For a largely rural society, where family farms were isolated in the hills, the weekly market day was as much an opportunity to socialise as to buy and sell products.
Today, those very same weekly markets across the Basque Country remain more than a commercial exchange. They are a social gathering, a celebration of human relations and food.
The characters on either side of the stalls and the variety of products on display - Idiazabal cheese, txacoli wine, Basque cider, salt cod and more - offer a great insight into Basque culture. Making sense of it all is much easier in the right company, which is why we'd like to pair you up with someone like Edorta, a historian and our local guide in Guernica.

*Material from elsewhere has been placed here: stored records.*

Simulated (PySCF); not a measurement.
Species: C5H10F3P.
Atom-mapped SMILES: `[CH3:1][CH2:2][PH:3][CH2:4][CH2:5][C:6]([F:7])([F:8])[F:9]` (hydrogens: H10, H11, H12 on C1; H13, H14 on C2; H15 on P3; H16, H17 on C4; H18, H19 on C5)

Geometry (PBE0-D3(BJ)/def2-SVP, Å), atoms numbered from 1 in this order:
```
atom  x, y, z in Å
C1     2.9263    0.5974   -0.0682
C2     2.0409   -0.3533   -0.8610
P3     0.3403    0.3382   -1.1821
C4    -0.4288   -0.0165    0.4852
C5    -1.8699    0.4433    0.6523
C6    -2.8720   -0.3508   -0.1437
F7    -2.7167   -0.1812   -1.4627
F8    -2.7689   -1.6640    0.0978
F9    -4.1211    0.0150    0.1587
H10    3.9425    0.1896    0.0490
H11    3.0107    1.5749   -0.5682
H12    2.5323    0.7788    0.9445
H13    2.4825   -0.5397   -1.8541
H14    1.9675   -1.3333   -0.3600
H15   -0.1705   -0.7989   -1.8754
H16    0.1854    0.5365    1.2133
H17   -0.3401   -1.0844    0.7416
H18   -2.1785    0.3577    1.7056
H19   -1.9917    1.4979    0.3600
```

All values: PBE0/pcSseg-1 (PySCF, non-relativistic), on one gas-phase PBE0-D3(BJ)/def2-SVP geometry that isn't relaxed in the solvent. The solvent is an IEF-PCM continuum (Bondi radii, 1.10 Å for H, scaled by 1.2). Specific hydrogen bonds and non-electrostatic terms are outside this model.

There are a few different markets we can take you to, depending on your schedule, but none resonate more deeply than Guernica’s...
On Monday 26 April 1937, hundreds of food producers were arriving from the surrounding hills to sell their home-grown and homemade produce, as they did every Monday.
Meanwhile, the elite Condor legion of the Luftwaffe, embedded with Nationalist Spanish forces on ‘training’, were taking to the skies. First the allied forces carpeted the town with bombs, then strafed it with machine gun fire.
When they were finished, the town was reduced to rubble and hundreds were dead or injured. It was a key turning point in the Spanish Civil War and the military theory behind the Blitzkrieg, Dresden, Hiroshima, Vietnam and Aleppo can all be traced back to this Monday in Guernica.
Few moments in this country's history have been as devastating or shocking.
Perhaps though, there is no better victory over those heartbreaking moments than to see life thriving in the market again, reminding us of the good things that are common to all cultures. Standing back to people watch, listening to the soundbites of market life and rummaging through the bounty of produce grown by the homesteads and farms of this fertile land is all the more rewarding because of the unique story of Guernica.